Parallel festival universes do exist, with a twist. Take Burning Man, turn its dusty playa into a sun-dappled beach, this time on a Cambodian island. Throw in some raw Eastern European energy and some sexy style, and you have one hell of a beach bash. Kazantip Republic (aka Z) is a tour-de-force, a party with principles that goes on for 24 hours a day for about two weeks.
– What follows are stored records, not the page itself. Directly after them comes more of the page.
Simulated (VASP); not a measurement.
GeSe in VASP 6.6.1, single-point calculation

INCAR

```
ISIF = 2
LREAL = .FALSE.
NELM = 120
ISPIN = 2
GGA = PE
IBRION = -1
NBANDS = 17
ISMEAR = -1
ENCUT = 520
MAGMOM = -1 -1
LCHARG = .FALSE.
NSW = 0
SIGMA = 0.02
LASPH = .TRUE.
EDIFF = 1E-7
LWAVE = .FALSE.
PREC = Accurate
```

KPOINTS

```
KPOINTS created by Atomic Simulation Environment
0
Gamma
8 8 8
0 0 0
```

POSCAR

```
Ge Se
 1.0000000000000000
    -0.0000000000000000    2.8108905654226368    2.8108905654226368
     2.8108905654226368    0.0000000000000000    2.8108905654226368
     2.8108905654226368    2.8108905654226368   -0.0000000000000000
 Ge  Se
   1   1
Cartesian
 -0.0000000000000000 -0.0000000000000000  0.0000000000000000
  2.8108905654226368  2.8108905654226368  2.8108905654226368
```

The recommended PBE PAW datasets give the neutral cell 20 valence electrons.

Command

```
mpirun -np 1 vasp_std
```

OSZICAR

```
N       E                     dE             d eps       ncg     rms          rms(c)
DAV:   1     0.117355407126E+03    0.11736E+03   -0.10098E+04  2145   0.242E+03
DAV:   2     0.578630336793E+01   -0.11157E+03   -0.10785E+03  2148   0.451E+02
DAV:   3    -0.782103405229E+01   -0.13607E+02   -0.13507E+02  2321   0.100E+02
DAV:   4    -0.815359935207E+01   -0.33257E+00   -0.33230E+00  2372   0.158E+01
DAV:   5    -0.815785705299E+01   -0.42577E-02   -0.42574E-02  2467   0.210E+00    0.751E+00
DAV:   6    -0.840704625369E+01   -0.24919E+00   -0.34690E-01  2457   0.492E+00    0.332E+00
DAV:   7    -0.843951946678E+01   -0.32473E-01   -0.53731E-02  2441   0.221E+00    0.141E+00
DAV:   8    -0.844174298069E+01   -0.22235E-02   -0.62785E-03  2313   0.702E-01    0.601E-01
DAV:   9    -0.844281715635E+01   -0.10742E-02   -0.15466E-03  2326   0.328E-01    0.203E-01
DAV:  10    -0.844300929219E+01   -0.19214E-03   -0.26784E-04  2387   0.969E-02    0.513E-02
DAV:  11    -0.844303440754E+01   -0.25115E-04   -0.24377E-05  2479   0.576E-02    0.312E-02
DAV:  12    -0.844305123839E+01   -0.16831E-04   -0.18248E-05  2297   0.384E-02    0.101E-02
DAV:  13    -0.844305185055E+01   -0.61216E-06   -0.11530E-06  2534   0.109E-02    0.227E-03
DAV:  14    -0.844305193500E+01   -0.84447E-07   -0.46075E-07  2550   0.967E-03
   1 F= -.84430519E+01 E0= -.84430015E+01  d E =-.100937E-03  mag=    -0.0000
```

Kazantip Republic: Surfing Gone Nuclear

Humble beginnings? Not so much. Kazantip Republic started out as a windsurfing competition combined with an underground rave held in an abandoned nuclear reactor (still unfinished as construction stopped after the Chernobyl meltdown). Last year it outgrew its home and moved to the idyllic beachfront locale in Anaklia, Georgia, attracting over 100,000 ravers annually to this slice of the Black Sea coast. In 2015, the party moved yet again to the tropical jungle beaches of Cambodia – to the tiny island of Koh Puos – until it was shut down by the Cambodian government over "sexy activities" and "indecent tourism." After this stroke of bad luck, it was announced that the gathering would once again return to its beachside home of Popovka, Crimea.

The Republic of Z

It’s not a festival, it’s a moment-in-time party republic. This imaginary country exists only for a while. It was born with the color orange, a splash of creative freedom in a former Soviet satellite.

The beach is two square kilometers of pure party paradise, where summer lovers and creative souls unite to worship the sun, sand, and sexiness that is Z. This land has its own constitution, religion, and rules. You are definitely no longer in Kansas anymore — you have arrived at Kazantip Republic. There are waterfront bars, underground lairs, large-scale art installations, and a series of rituals sure to keep you guessing and saying, “Where am I?” and “What does this all mean?”

Ruled by a “ruthless” self-proclaimed party PreZident, Nikita Marshunok, Kazantip Republic was his response to the world around him, and his followers are fanatical and fantastical. In his words, it’s “summer year round” and “life with no pants.”

Getting a ViZa

It’s not a ticket, it’s a ViZa. The borders of this rogue republic are guarded by a small army. And when we say army, we mean it. There are armed guards, and the gates have facial recognition ticketing. Needless to say, you’ll want to play by the rules when visiting this republic. That means being respectful of other people (don’t be creepy) and not urinating in public. A ViZa costs about 211 Euros for the two official weeks.

The Constitution of Z

The event is governed by the “Constitution of Z,” a jabberwocky-esque amalgamation of “rules” that include:

  • The Kazantip Republic is movable state, which has borders, but no stable area and can occasionally change its position in space.
  • Corn on the cob and fried sunflower seeds are the national food of the Kazantip citiZens.
  • A piece of music able to give the PreZident goose bumps is deemed the National Anthem of the Republic.

Read the full version here.

Not So Fast

Despite the Vice documentary “Raving on the Black Sea” and more gorgeous people than you’ve ever seen your whole life, don’t expect you’ll be getting much of anything besides eye strain if you don’t speak Russian, Georgian or Ukrainian (or given this year's location, Khmer). In the past, Kazantip has been a party stop of the Russian elite and a who’s who of partiers in the know (you’ll see their mega yachts parked right off shore). However, if by chance you do meet the girl or boy of your dreams you can get a fast marriage at Z, which means your love will be recognized inside of the Republic, but please come dressed for the part. The ceremony is as much about fashion as circumstance.